Russian president Vladimir “Yes, I’m Back Again” Putin arrived in Beijing today as part of what appears to be a “Who Needs the West?” foreign tour. This is Putin’s first Asian trip since returning for his third presidential term last month. His three days in China will be spent strengthening Sino-Russian economic ties and solidifying the two powers’ common positions on Syria, Iran and other nettlesome international hotspots.
After decades of antagonism and persistent territorial disputes along their 4,300 km (2,670 mile) border, Moscow and Beijing have long since put aside their Soviet-era rivalries and have been forging a strategic alliance they see as a counterweight to the US-EU partnership in the West.
Cover for Damascus
From a practical standpoint, this visit will give Putin and the Chinese leadership a chance for a powwow on how to deal with growing western pressure for international action on Syria, as the country slips from democratic uprising to emerging civil war. Both countries have used their position as permanent members of the United Nations Security Council to block efforts to impose sanctions on the government of Bashar al-Assad for an increasingly brutal and bloody campaign to crush opposition to his autocratic rule.
Beijing and Moscow will probably reinforce each other's position that the violence in Syria must be resolved by Syrians, without outside interference. Meanwhile, Russia, long Syria's patron, continues to supply arms to Assad’s army.
Iran will also be on the agenda. The largely futile talks two weeks ago in Baghdad over the extent and purpose of the Islamic Republic’s nuclear programme will continue later this month in Moscow. Iranian president Mahmoud Ahmadinejad will be in Beijing on Thursday for a Central Asian security summit, where he’s scheduled to meet both Chinese and Russian officials. Both countries have been critical of western economic sanctions, which are meant to pressure Iran into dropping what the west believes is a clandestine nuclear weapons programme.
As much as anything, Putin’s trip to Beijing gives Russia and China a chance to present themselves as a power-bloc eager to counter the influence of the West. An official commentary in the China Daily, the voice of the Chinese Communist Party, describes the Russian president’s visit as part of a growing partnership in which “…the two giant neighbours, carrying out ever-deepening co-operation, have become active agents of tilting balance toward a multipolar world and expediting the rise of new political and economic orders."
It goes on: "Both countries oppose the cold-war style alliance and seek to build a new-style partnership based on equality and mutual respect.”

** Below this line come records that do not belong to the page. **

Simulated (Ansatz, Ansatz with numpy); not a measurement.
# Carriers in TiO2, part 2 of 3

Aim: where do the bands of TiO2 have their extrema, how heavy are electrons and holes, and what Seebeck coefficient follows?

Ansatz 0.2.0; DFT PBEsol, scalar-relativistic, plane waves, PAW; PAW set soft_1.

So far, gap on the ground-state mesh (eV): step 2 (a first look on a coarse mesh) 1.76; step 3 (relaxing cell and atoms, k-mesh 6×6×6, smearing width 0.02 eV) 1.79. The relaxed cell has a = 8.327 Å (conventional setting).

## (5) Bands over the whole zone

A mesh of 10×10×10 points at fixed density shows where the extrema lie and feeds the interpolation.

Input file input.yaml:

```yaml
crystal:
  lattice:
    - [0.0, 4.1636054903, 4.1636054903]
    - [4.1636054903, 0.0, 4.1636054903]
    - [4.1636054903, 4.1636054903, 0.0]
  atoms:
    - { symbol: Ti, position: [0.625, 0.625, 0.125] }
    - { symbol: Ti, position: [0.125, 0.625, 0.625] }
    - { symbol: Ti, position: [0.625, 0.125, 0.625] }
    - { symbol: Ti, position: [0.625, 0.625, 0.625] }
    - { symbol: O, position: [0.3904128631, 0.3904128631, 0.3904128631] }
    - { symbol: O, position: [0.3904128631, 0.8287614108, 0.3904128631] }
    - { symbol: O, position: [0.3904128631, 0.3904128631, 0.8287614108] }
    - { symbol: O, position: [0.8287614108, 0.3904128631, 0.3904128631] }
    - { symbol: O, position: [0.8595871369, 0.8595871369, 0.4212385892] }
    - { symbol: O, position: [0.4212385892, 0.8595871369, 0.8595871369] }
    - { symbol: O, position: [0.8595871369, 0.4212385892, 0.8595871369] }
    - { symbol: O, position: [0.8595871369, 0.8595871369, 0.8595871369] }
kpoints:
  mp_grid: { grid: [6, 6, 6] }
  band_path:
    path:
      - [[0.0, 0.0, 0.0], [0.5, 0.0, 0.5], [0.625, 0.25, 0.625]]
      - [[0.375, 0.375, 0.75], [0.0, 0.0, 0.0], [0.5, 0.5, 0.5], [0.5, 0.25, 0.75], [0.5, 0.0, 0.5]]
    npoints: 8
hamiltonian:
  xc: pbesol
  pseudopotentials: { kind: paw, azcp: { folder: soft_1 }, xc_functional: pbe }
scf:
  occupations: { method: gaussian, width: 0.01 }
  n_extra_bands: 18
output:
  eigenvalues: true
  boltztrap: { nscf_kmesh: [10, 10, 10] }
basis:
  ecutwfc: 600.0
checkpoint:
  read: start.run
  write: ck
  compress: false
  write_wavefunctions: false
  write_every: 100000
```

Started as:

Russia Today republished a speech by Putin, previously carried in a major Chinese newspaper, in which he pointedly warned that: "It is not possible to set the global agenda today behind Russia’s and China’s backs and without taking their interests into account. Such is the geopolitical reality of the 21st century."
After several days of high-level back-patting and self-reinforcement, the prospects for any short-term softening of Chinese or Russian positions on Syria, Iran, democratic freedoms or other issues of concern to the west are not cheery.